Biased context aggregation scale: The fusion weights in SKNet and ResNeSt are generated via the global channel attention mechanism , which is preferred for information that distributes more globally. However, objects in the image can have an extremely large variation in size. Numerous studies have emphasized this issue that arises when designing CNNs, i.e., that the receptive fields of predictors should match the object scale range [52, 34, 35, 22]. Therefore, merely aggregating contextual information on a global scale is too biased and weakens the features of small objects. This gives rise to the question if a network can dynamically and adaptively fuse the received features in a contextual scale-aware way.

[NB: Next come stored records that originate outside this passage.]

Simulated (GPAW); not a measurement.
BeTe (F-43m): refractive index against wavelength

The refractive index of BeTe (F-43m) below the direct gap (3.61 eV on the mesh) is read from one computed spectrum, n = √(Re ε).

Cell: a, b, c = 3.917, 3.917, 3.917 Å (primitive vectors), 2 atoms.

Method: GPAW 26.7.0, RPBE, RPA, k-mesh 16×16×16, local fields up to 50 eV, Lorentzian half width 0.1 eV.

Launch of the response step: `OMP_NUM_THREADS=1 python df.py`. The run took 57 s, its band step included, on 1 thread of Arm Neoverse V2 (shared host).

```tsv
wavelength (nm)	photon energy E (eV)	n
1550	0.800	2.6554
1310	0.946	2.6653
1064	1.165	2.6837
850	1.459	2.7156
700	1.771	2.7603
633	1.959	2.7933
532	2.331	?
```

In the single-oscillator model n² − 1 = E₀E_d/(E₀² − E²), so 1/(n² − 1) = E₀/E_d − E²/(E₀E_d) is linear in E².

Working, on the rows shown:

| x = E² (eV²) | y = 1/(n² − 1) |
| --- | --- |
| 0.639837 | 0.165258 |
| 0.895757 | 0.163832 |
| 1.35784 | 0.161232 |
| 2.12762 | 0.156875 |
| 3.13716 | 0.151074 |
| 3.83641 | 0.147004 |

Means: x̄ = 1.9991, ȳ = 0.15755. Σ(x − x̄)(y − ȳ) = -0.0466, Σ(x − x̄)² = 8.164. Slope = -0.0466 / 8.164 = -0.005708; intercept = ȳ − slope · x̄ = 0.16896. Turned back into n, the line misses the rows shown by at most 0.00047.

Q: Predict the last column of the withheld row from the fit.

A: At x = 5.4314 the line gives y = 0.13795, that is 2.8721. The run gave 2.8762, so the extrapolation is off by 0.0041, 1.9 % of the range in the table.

Motivated by the above observations, we present the attentional feature fusion (AFF) module, trying to answer the question of how a unified approach for all kinds of feature fusion scenarios should be and address the problems of contextual aggregation and initial integration. The AFF framework generalizes the attention-based feature fusion from the same-layer scenario to cross-layer scenarios including short and long skip connections, and even the initial integration inside AFF itself. It provides a universal and consistent way to improve the performance of various networks, e.g., InceptionNet, ResNet, ResNeXt , and FPN, by simply replacing existing feature fusion operators with the proposed AFF module. Moreover, the AFF framework supports to gradually refine the initial integration, namely the input of the fusion weight generator, by iteratively integrating the received features with another AFF module, which we refer to as iterative attentional feature fusion (iAFF).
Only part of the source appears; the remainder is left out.